And this Sunday, in a COMPLETELY meaningless game against Green Bay, a game that Alexander will likely otherwise not even play in, I’m guessing that if the same situation comes up, he’ll be sent out to run the ball Yet Another Yard to break the record, and everyone will celebrate him like it’s some vast achievement.

So let’s recap this: Someone ELSE does the work for 99 yards, and then this guy gets put in to move the ball three feet? _I_ could move the ball three feet.

What good is keeping track of this record if it’s so easily hacked like this? Why not keep some guy on the bench whose LONE JOB it is to run the ball in every time they are on the 1-yard line?

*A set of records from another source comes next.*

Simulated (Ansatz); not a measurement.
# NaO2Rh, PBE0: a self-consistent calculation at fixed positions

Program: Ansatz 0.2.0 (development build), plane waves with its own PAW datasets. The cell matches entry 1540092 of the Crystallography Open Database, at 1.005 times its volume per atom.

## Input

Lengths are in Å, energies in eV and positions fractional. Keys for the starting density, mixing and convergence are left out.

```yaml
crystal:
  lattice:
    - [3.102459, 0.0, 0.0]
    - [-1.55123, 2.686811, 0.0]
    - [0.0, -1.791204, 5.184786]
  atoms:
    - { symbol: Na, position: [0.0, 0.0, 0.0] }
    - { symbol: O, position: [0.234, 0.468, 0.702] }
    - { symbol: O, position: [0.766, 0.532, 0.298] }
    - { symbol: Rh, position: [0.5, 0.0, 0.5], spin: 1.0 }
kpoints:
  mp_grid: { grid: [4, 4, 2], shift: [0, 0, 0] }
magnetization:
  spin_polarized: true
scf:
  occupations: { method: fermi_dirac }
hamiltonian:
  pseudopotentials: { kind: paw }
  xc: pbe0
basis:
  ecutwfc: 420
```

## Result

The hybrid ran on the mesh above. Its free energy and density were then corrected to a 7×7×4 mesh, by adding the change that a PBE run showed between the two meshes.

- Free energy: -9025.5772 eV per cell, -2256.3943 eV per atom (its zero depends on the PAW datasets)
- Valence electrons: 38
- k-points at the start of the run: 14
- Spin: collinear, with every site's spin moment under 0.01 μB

Football specializes everything else; every team has a guy whose only job it is to snap the ball to the punter. No other time, just when it needs to be snapped a long way ‘cuz the punter stands back some. Why not this? I would be more than happy to be the Seahawks’ designated Three Feet Guy, and for a whole damn lot less than most of these guys pull down.

Un-Fair Warning

Tonight I made a frozen lasagna I picked up at the store last night for dinner, because I’ve spent much of the rest of the day doing my holiday candymaking and didn’t want to have to worry about making something more complicated.

A few minutes ago, I was packing up the leftovers (the other advantage to frozen lasagna is that it leaves behind plenty of leftovers to take to work for lunch during the week), and as I finished transferring the final piece to Tupperware, I noticed the following, imprinted dead-center in the bottom of the pan:

ALWAYS SUPPORT THE BOTTOM

While I appreciate their concern, and their desire to keep me from spilling lasagna all over my kitchen floor as a result of picking up a flimsy foil pan, I feel it necessary to point something out here:

When the pan is EMPTY, and you are able to read this message, there is no need to support it.

When the pan is FULL, and therefore requires some extra support, the cook will never see this warning. BECAUSE THERE IS LASAGNA IN THE WAY.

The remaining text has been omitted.